Feel free to hit the delete button now if you wish although I will endeavour
to make at least one reference to Radiation Protection in the posting (if
for no other reason than to remind myself what I do for a day job)
Norm,
Is this posting your definitive response, as indicated in your
e-mail 13 December 03:53, to my e-mail of 11 December (re recent safety
hazards at ageing nuclear plants) or is there more to follow?
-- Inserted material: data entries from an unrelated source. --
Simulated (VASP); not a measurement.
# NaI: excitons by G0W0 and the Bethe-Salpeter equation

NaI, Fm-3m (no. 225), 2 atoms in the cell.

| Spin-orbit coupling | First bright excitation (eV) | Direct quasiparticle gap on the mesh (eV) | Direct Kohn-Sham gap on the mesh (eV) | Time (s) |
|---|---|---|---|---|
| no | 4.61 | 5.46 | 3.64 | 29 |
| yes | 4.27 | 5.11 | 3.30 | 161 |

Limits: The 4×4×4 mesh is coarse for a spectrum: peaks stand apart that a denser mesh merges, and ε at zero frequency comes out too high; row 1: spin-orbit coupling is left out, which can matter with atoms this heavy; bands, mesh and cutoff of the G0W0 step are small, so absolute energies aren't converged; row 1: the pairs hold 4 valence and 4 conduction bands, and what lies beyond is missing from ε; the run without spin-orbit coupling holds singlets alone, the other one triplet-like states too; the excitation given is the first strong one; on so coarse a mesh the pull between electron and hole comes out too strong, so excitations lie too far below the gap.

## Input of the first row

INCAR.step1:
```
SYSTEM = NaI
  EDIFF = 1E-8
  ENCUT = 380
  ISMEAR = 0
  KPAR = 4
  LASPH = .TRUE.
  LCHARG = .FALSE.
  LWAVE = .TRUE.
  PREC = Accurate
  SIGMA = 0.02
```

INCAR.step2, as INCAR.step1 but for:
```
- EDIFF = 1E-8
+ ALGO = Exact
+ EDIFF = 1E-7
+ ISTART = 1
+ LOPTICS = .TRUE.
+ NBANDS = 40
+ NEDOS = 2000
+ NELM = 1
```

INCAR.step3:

In you reply I would be grateful if "you" could provide a definitive
statement on whether US Nuclear Plants are having increased shutdowns due to
ageing items of plant and equipment, as there seems to be some confusion in
your postings on this issue. The original posting implied that over the
last three years "worn-out equipment at U.S. nuclear power plants has caused
more than 50 fires, radiation or steam leaks or other serious safety hazards
requiring shutdown of the nuclear reactor". In addition Lochbaum states
that "failures [of plant and equipment] are simply not being prevented
because many nuclear plants have been forced to shut down since January 1,
2000, after ageing equipment broke".
Seems straightforward so far, Nuclear plants are getting older, equipment
is failing, the reactors have to be shutdown. The incidents cited have
happened since 1999 therefor the ageing nuclear stations are becoming less
reliable and so less safe. BUT then to muddy the waters Lochbaum also
says "Every nuclear plant in the United States is in Region B! heading
towards Region C!" Lochbaum states that region B (of the bathtub curve)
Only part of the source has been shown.